Tuesday, July 27, 2010

The Cubs: All-Bust Team (2000-2010)

Being a Cubs fan is a tough job. It's bad enough that we have to watch this team lose so often, but we also have to sit around and watch "future hall-of-famers" head to the disabled list, the bench, the minor leagues, and/or other teams. In fact, we could field an entire roster with players who were supposed to be stars at their respective positions and didn't quite pan out just in the last 10 years. The starting line-up would look something like this:

C - Todd Hundley

After he hit 24 HRs two years in a row for the Dodgers, the Cubs brought in the son of former Cub great Randy Hundley to answer all of our catching problems. Maybe the steroids wore off (Hundley was named as a user in the Mitchell Report) but he managed just 28 HRs total in his two years in Chicago. Even worse were his batting average (around .200) and his OBP (under .300).

1B - Hee Seop Choi

Who needed Mark Grace? Choi was the new Mark Grace. He was the power-hitting, Asian Mark Grace. I even raved to my friends about the homerun I saw him hit over the pool in right field when he was an Iowa Cub playing against my hometown New Orleans Zephyrs. Unfortunately, Choi's minor league heroics did not translate to the Major Leagues, where he only hit 40 HRs and 120 RBIs in his career. Of course, most of that is the Marlins' problem since they gave us Derrek Lee for Choi back in 2004. (By comparison, Lee hit 78 HRs and 205 RBIs in the two years following the trade.) One of the few times we've successfully sold high on a prospect that didn't reach his potential. Speaking of which...

2B - Bobby Hill

After the Cubs drafted Hill in the 2nd round in 2002, all we heard was how great he was going to be. He would soon be our starter at 2B and would be there for years to come! Like Choi, I made sure I got to see him play for Iowa a few times. He was going to steal bases and drive in runs. He was the next Sandberg! So you can imagine that fans were reluctant to embrace the trade that sent him to Pittsburgh in the Aramis Ramirez deal. Good thing Aramis has hit about 280 HRs while Hill knocked out 6 in his short Major League career.

3B - Aaron Miles

Am I stupid, or what? Everyone knows Miles is a second baseman. Well, here's the deal. Our team thought it was a great idea to let Mark DeRosa get away before last season. Why? Oh, because we could sign Aaron Miles instead. DeRosa hit 21 HRs and 87 RBIs in 2008. While those were great numbers, they were even more important because DeRosa provided insurance at 3B. Sure enough, when Aramis Ramirez missed half of last season, instead of DeRosa's 23 HRs, 78 RBIs and his ability to play 3B, we had Miles's 0 HRs and 5 RBIs, along with his .185 average. But hey... he was a switch-hitter!

SS - Nomar Garciaparra

I remember the day we traded for Nomar. He had hit over .370 one year. He had once hit 35 HRs. He was mentioned with A-Rod and Jeter whenever anyone talked about the game's best shortstops. Of course, in a Cubs uniform, he couldn't even stay healthy for half a season and was never the same. Some people blame steroids. Others blame a more likely cause: the Cubs.
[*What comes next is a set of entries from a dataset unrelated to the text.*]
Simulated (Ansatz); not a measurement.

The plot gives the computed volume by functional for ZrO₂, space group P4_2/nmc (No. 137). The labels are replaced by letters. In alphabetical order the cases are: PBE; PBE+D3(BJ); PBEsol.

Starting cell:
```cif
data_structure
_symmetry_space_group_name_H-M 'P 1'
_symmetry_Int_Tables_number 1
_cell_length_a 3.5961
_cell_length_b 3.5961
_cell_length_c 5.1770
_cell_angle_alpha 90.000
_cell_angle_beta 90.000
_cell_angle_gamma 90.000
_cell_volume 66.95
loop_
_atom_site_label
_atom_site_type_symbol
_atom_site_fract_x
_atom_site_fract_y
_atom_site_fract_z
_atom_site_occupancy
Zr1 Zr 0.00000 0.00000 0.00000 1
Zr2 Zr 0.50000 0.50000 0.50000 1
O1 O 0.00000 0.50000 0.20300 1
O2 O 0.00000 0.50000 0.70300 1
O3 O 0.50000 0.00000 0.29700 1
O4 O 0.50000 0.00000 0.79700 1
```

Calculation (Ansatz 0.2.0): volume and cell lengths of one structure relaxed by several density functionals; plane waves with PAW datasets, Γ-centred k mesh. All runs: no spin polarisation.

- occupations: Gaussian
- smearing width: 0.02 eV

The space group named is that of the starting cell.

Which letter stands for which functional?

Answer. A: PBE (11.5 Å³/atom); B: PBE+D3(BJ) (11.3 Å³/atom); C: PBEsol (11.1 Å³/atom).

OF - Milton Bradley, Felix Pie, Kosuke Fukudome

OK, so everyone knew what to expect from Milton Bradley. And even as he was imploding, we still thought he could get it together. The biggest mystery now is how we got the Mariners to take him from us for Carlos Silva!

Pie, on the other hand, was a five-tool player! Remember? We wouldn't trade him for anything. You could've offered us the Yankees' starting line-up and Jim Hendry would've rejected that. But then we found out his five tools were like striking out and maybe chewing bubble gum or something. In the end, we got a couple of minor leaguers for him as the next Sammy Sosa turned out to be the next Corey Patterson.

And then there's Fukudome. When we signed Kosuke, we were told he had 30/100 potential. We just didn't know those numbers would be 3-year totals! (After 2.5 seasons, he's totaled 29/138.) He's not a bad player and seems to be a great teammate. But the Cubs are paying him the salary of a Major League All-Star and he isn't even good enough to start on a pretty bad team. Instead he is in a platoon with Xavier Nady in the FOURTH outfield position. Meanwhile, Sam Fuld and Micah Hoffpauir remain in Iowa.

SP - Rich Hill

I don't get this one. In 2007, Hill was 11-8 with a 3.92 ERA and 180+ strikeouts. A year later he ended up being traded to the Orioles (of course) for a player to be named later. He is currently playing for Boston's AAA team.

RP - Antonio Alfonseca

After saving about 100 games for Florida in three years, Alfonseca blew 9 saves for the Cubs in 2002 while saving only 19. Removed from the closer role in 2003, he posted an ERA near 6... which is the number of fingers he has on each hand! Sometimes, kids, 12 fingers just aren't enough.

Manager - Lou Piniella

I like Lou and I've enjoyed his grumpy grandpa attitude as much as anyone. But zero playoff wins in four years didn't quite cut it. Dusty Baker may have ruined Mark Prior's arm and all, but at least I was having playoff parties at my house where we all had toothpicks in our mouths. Hopefully Girardi or Sandberg can lead us back...

Scapegoat - Steve Bartman

Of course, everything on this list and everything bad that has ever happened to the Cubs is this man's fault. Don't forget that.


The Speedgeek said...

You should know that this column made me throw up in my mouth 12 times. Thanks for the ruined lunch hour.

Yours truly,
The Speedgeek

Mike said...

Uh huh. What about the fact that the Phillies were open to trading J.A. Happ, wanted Ted Lilly, and we didn't make that deal happen? Instead we're gonna end up with some AA dude from Minnesota or something.

Sorry if I just ruined dessert.

Unknown said...

I'd still have to put Soriano on this list. He has missed too many basic fly balls in his life.